I have an PDF that contains a dummy ID that needs to be replaced. To check, if there
is way to do this, I used qpdf to expand the PDF using
qpdf --qdf --object-streams=disable orig.pdf expanded.pdf
Using a hex editor I located the dummy ID in expanded.pdf and changed the value by
simply swapping two digits
<001800180017> Tj => <001700170018> Tj
and saved it. Opening expanded.pdf in Acrobat didn't show the modification. The original
ID 443 is still rendered, but searching for "443" doesn't find it. When searching for
"334", the modified content, I get the rendered original ID 443 highlighted.
The PDF consist of text and vector graphic. When I insert additional digits (which obviously
invalidates the offsets in the xref), I get an error message regarding a missing font and
all digits are shown as dots but the vector graphic is still in place. This seems to indicate
that the ID is not part of the graphic.
What did I miss?
EDIT 1:
After mkl's comment, I did a deeper analysis of my PDF and found, that beside the obvious graphic content, all text was rendered by a series of m/l/c commands follwoed by a BT/ET section. Color for stroke and non-stroke was 0,0,0 for both in the BT/ET section.
Is this because of the used embedded non-standard font?
Are PDFs with embedded fonts usually done this way? A graphics part for the visual representation and a transparent (hidden) text part just to get searching and highlighting capabilities?
Looking back I wonder what I did to get the dots when I first modified the
content. I seems impossible and I can't reproduce it either.
Thanks
Tom
First off, the following is merely guesswork as you could not share the pdf in question. Educated guesswork but guesswork nonetheless.
You report that you changed the value by simply swapping two digits in the text drawing instruction argument and now can successfully search for the value with swapped digits but that Acrobat didn't show the modification.
Furthermore you observed that all text was rendered by a series of m/l/c commands followed by a BT/ET section.
The main situation in which one observes text being rendered as arbitrary vector graphics (a series of m/l/c commands), is in pdfs in which the producer didn't want text extraction to be possible and replaced text drawing instructions by arbitrary vector graphics instructions.
This apparently is not the case in your pdf as the text drawing instructions are not replaced but merely supplemented by the vector graphics ones.
Supposing that this construct is used for a reason and not by accident, I can only assume that the pdf producer was not willing or allowed to embed the font in question but wanted the specific font appearance to be displayed without having to count on the font being installed on the computer the pdf is viewed on.
Thus, the text appearance is drawn using arbitrary vector graphics instructions and the following text drawing instructions actually draw nothing but merely make the text searchable and extractable. This way there is no need to embed the apparent font face as font program. (Text drawing instructions can be made to draw nothing either by using a font with all blank glyphs or by using the text rendering mode "invisible".)

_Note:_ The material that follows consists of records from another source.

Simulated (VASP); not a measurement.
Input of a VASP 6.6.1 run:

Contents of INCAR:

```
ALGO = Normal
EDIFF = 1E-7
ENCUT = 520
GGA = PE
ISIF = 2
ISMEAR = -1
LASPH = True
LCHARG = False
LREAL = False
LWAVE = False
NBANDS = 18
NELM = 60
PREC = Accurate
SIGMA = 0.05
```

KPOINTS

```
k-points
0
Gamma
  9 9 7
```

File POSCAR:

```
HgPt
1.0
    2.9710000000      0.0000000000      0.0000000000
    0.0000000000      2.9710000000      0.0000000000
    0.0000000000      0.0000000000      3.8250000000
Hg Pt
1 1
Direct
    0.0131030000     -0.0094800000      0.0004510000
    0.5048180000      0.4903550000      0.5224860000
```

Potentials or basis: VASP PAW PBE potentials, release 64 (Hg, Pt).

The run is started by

If this assumption turns out to be correct, your task to replace the dummy id requires not merely editing the arguments of the text drawing instructions but also replacing the arbitrary vector graphics instructions showing the dummy id appearance by other instructions showing the actual id.
If you happen to have the font in question and are willing and able to embed it, you can actually replace the arbitrary vector graphics instructions by text drawing instructions using the font. Otherwise be prepared to also draw the actual id as arbitrary vector graphics.

How to detect visible text in a text field in a PDF?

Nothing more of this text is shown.